MACS 40000: Economic Policy Analysis with Overlapping Generations Models (Autumn 2017)

	Dr. Richard Evans
Email	[email protected]
Office	250 Saieh Hall
Office Hours	W 10:00am-noon
GitHub	rickecon

Meeting day/time: M,W 1:30-2:50pm, Swift Hall, Room 208
Office hours also available by appointment

Prerequisites

Advanced undergraduate or first-year graduate microeconomic theory, linear algebra, multivariable calculus, recommended coding experience.

Texts

Evans, Richard W. and Jason DeBacker, Overlapping Generations Models for Policy Analysis: Theory and Computation, unpublished draft (2017).

Course description

This course will study economic policy questions ideally addressed by the overlapping generations (OG) dynamic general equilibrium framework. OG models represent a rich class of macroeconomic general equilibrium model that is extremely useful for answering questions in which inequality, demographics, and individual heterogeneity are important. OG models are used extensively by the Joint Committee on Taxation, Congressional Budget Office, Department of the Treasury, and Federal Reserve System for policy analysis in the United States as well as in other developed nations.

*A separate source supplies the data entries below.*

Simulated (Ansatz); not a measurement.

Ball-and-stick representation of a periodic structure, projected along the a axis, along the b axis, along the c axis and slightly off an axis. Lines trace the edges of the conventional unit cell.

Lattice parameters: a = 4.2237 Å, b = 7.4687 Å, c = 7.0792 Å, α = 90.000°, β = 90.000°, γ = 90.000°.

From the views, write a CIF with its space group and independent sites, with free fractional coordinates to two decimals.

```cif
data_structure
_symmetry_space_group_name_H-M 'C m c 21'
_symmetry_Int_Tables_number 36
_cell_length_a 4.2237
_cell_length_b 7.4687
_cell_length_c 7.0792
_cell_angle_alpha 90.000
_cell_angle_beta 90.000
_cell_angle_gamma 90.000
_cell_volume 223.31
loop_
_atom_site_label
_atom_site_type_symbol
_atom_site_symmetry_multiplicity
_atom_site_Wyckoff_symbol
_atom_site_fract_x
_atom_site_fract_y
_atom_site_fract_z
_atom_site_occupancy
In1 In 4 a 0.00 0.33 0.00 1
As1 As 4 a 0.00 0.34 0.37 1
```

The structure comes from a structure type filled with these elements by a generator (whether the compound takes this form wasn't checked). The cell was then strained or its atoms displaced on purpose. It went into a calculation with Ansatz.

This course will train students how to set up and solve OG models. The standard nonlinear global solution method for these models--time path iteration--is a fixed point method that is similar to but significantly different from value function iteration and policy function iteration. This course will take students through progressively richer versions of the model, which will include endogenous labor supply, nontrivial demographics, bequests, stochastic income, multiple industries, non-balanced government budget constraint, and household tax structure.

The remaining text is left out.